Phase 0 Research — Quality and DevEx Hardening 3.2

Mission: quality-devex-hardening-3-2-01KRJGKH Spec: spec.md Plan: plan.md

This Phase 0 research is deliberately focused. Pre-mission research is comprehensive — see /work/findings/00-summary.md, refactor-audit.md, rule-pipeline-pattern-survey.md, and the six per-ticket findings. This file covers only the gaps that surfaced during plan-phase elaboration; it does not re-litigate decisions already taken (e.g. the resolved Decision Moment on mypy scope).

1. re2 typing strategy under strict mypy

Decision

Drop strict on re2 import sites only. Mark the import with type: ignore[import-untyped] and a comment that references this decision.

Rationale

  • The re2 package (Google RE2 Python bindings) ships no .pyi stubs and no Type Information PEP-561 marker.
  • Authoring a stub set for the re2 surface is a non-trivial side mission; the surface includes compile/search/match/replace + flag constants. Pedro estimates 1–2 hours of stubs work, all of which is throwaway when re2 upstream ships its own stubs (already discussed in the upstream tracker, no ETA).
  • Replacing re2 usage with the stdlib re module is not safe: re2 is specifically used as the escape hatch in the secure-regex-catastrophic-backtracking tactic for callers that cannot rewrite to a linear pattern. Removing it widens the catastrophic-backtracking surface.
  • The re2 call sites are narrow (handful of imports) and Pedro can localize the type: ignore so the rest of the codebase remains strict.

Alternatives considered

AlternativeWhy rejected
Author .pyi stubs for the re2 surface used in this repoNon-trivial effort; thrown away when upstream ships stubs; pulls scope out of this mission's structural-debt focus.
Replace re2 calls with stdlib reRemoves the linear-time escape hatch documented in the secure-regex tactic. Net regression.
Drop re2 entirely as a dependencySame as above — removes the option of using a non-backtracking engine where rewrites are infeasible.
Vendor re2 stubs from a third-party package (e.g. types-re2 if it existed)No such package on PyPI as of this research; option not available.

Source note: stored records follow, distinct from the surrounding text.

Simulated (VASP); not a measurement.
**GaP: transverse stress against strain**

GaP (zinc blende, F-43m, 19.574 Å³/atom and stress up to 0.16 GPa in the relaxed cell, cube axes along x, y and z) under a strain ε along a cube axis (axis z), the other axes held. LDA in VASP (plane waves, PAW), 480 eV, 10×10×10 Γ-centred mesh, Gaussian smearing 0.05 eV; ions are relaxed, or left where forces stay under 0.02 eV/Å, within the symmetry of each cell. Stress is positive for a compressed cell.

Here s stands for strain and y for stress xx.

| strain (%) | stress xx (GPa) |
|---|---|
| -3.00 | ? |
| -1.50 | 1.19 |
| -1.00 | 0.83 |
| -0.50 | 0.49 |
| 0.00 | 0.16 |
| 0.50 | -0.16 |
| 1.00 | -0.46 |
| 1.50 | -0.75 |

Implementation note for WP01

Each re2 import site gets:

import re2  # type: ignore[import-untyped]  # see research.md §1; upstream stubs pending

Mission's CHANGELOG entry mentions the localized ignore and references this research file.


2. Sonar new-code baseline reset evidence

Decision

Do not reset the baseline. Produce the evidence the release owner needs to make the call themselves, but Pedro recommends keeping the current baseline because resetting hides the debt the mission is actively paying down.

Rationale

  • The current "previous version" baseline anchors the new_coverage and new_security_hotspots_reviewed metrics to a real diff window that the team is held accountable for.
  • Resetting the baseline (to e.g. the latest 3.2.0rcN tag) would mathematically zero out the gap without the team writing any new tests — the gate would flip green by definition, not by improved coverage.
  • Pedro's research lens: a release-stability outcome cannot be claimed by moving the goalposts. Issue #595's spirit is "the new release-path coverage debt is real; pay it down". A baseline reset would silently invert that intent.

Evidence package for the release owner

To support the decision (whoever makes it), the following data lives in this research file:

  • Current Sonar gate status on main: ERROR; new_coverage 58.8 %; new_security_hotspots_reviewed 0 %; total hotspots 6; total code-smells on new code 724.
  • New-code window: anchored to the previous version baseline (Sonar default). Exact baseline tag visible in the Sonar Priivacy-ai_spec-kitty project's Administration → New Code panel.
  • Files with the largest uncovered new-code surfaces (top 10): cli/commands/charter.py (645/891), cli/commands/doctor.py (418/464), next/_internal_runtime/engine.py (303/502), doc_analysis/gap_analysis.py (273/339), drg/migration/extractor.py (239/261), dashboard JS (192/192 — out of scope, not Python), cli/commands/charter_bundle.py (177/208), orchestrator_api/commands.py (176/203), cli/commands/agent/config.py (171/187), cli/commands/implement.py (167/267).
  • These surfaces are all release-path CLI code; the new-code window correctly captures the recent expansion that drove the gap. Resetting would re-anchor to a snapshot that no longer reflects the codebase's current breadth.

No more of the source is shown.